It's bizarre to think that reading, once a completely solitary experience, is now a shared, communal activity that connects people, places, events, history...
I realise this is a very high minded thought to be having on a Tuesday after a long weekend, but I just finished reading De Niro's Game by Rawi Hage, who read beautifully from it at the Sydney Writers' Festival. It's about the war in Lebanon, which in some form or other continues today (see here, here and here). It is discussed here and reviewed by ordinary punters here.
What the hell did readers do when they finished reading a book in ye olden days before the internet? Just thought about it a bit, I guess.
Here is a slightly less serious happening than the war in Lebanon but it is something I would like to share also through the now communal act of reading:
On Saturday morning my car was stolen from out the front of my house. I felt sad and worried about it. Today (four days later) I got a call from the police - it had been found! Not three blocks from where it went missing.

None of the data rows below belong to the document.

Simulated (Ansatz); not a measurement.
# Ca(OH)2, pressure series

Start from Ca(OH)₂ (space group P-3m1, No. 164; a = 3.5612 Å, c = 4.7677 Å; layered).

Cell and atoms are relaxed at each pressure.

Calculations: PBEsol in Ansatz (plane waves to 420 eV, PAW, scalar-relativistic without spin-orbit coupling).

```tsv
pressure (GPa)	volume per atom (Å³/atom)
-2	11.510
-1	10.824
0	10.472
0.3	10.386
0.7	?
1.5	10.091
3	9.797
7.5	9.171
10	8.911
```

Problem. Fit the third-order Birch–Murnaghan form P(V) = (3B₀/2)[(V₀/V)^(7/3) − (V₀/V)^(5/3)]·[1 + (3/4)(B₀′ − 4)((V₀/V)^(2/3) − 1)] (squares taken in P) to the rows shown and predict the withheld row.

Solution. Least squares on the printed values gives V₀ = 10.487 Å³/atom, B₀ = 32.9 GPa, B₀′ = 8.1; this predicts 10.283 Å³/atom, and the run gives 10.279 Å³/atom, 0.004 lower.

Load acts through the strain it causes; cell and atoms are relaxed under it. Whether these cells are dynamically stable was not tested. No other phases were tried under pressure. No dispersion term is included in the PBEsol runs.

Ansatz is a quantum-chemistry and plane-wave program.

It was a little smelly and had a cigarette burn in the backseat, but apart from that all fine.
What I can't get over is the following:
1) The thieves had put petrol in the car (it ended up with more petrol than it did when parked out the front of my house on Friday night).
2) The thieves had put P Plates up on the front and back windscreens. And left them there. How very law-abiding of them!
3) They had changed to a FM radio station - a slightlier groovier funkier station than me. Made me feel a little embarrassed. What they must have thought of me.
4) They HADN'T stolen the 'For We Are Young And Free' poster from the back seat. Idiots! Do they know how much that is worth?